Sunday, March 28, 2010

The best of the 'The 48th Annual Ann Arbor Film Fest' This Animated Life night

The other day I covered the best of the opening night. So tonight I am throwing out the best of what I watched Friday night at the animation portion called 'This Animated Life'.

Once again there were some really good movies and then there were some really bad and seriously hard to watch movies.

'Alma'
I saw this online awhile ago and thought it was just so creepy and weird and wonderful that when I saw it listed in the program for the festival I just HAD to go see it on the big screen. It is probably the best in terms of actually having a story and also being really professional in appearance. 'Alma' is about a little girl of the same name, who happens upon a toy store with a doll that looks just like her standing in the window. Upon closer inspection that doll moves further into the store...watch to see what happens.

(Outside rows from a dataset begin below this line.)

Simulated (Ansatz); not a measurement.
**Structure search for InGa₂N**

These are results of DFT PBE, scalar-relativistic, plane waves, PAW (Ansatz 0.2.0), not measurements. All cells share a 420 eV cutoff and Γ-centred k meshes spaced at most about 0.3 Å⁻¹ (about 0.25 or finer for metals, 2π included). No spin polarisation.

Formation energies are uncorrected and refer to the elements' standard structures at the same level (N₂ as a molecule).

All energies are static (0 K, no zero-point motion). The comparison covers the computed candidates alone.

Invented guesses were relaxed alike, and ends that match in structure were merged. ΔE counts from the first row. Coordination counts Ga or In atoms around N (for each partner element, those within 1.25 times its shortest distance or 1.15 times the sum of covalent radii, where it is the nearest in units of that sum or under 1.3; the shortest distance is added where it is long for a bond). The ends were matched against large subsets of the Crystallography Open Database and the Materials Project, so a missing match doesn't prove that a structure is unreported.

'The Black Dog's Progress'
A short animated film told through multiple flip books that are both completely adorable and then, quickly, morph into incredibly disturbing. Makes you really feel for the little black dog.



'Please Say Something'
A collection of short episodes about the relationship between a cat and a mouse. The animation is really adorable, the sounds are precious and the subject matter is quite heavy at times.



'Horn Dog'
The really wrong tale of a dog that is in love with some other dog. It's very funny and, like I said, very wrong. Here is a clip since I didn't see the whole short online. Sorry.

Wednesday, March 24, 2010

The best of the 'The 48th Annual Ann Arbor Film Fest' opening night!

I went to the opening night festivities of the Ann Arbor Film Festival last night. I've never been there before but since I'm all into this crap now and going to school for film, I figured I should go and see if I like it (next year I may get the festival pass). I did, even though several of the films shown were what I would call...awful.

The Ann Arbor Film Fest is an experimental film fest, so it makes sense that a lot of these films were, how do I say it delicately, mind-bendingly bad. But this post is about the best films from last night, not the worst...I'll get to that in time.

'El ataque de los robots de Nebulosa-5'
An absolutely charming little film about a man who, I believe, either gets drunk at his birthday party or has a fit of some kind, and has a vision of robots from Nebulosa-5 coming to him to inform him of their impending invasion. He tries to tell his mother and cousin about it, but they don't believe him. The neighbor and his brother sometimes come and make fun of him, but still he waits in the park next to his house where the dogs shit for the invastion to come.
The film is black and white, has some good looking shots, has a very distinctive lead actor and is very unique.


'Missed Aches'
Joanna Priestly's Flash animated short about spell-check errors is so funny and fresh. I laughed so hard at this and loved the cute little characters. Wish the whole thing was online.
Here's a preview:


'Photograph of Jesus'
This is one of the best of last night because it's so funny and so imaginative. It covers some weird requests for photos from the Hulton Archive/Getty Images collection. Requests like a photo of Jack the Ripper, Jesus, a yeti, etc...you know, things that no one has photos of. The film is animated with a voice over from a man who works in the archive and it's quite entertaining.


'Fantasy Suite'
Unfortunately this isn't online, at least I can't find it. This was seriously hilarious! Kent Lambert took footage from some crappy 80's movies and The Bachelor and melded them into some kind of humorous commentary on western heterosexual romance (got that from the A2 Film Fest book, since I couldn't describe it myself). He slowed down the clips from The Bachelor, making it really funny and also, somehow, making the show interesting to watch. It was great!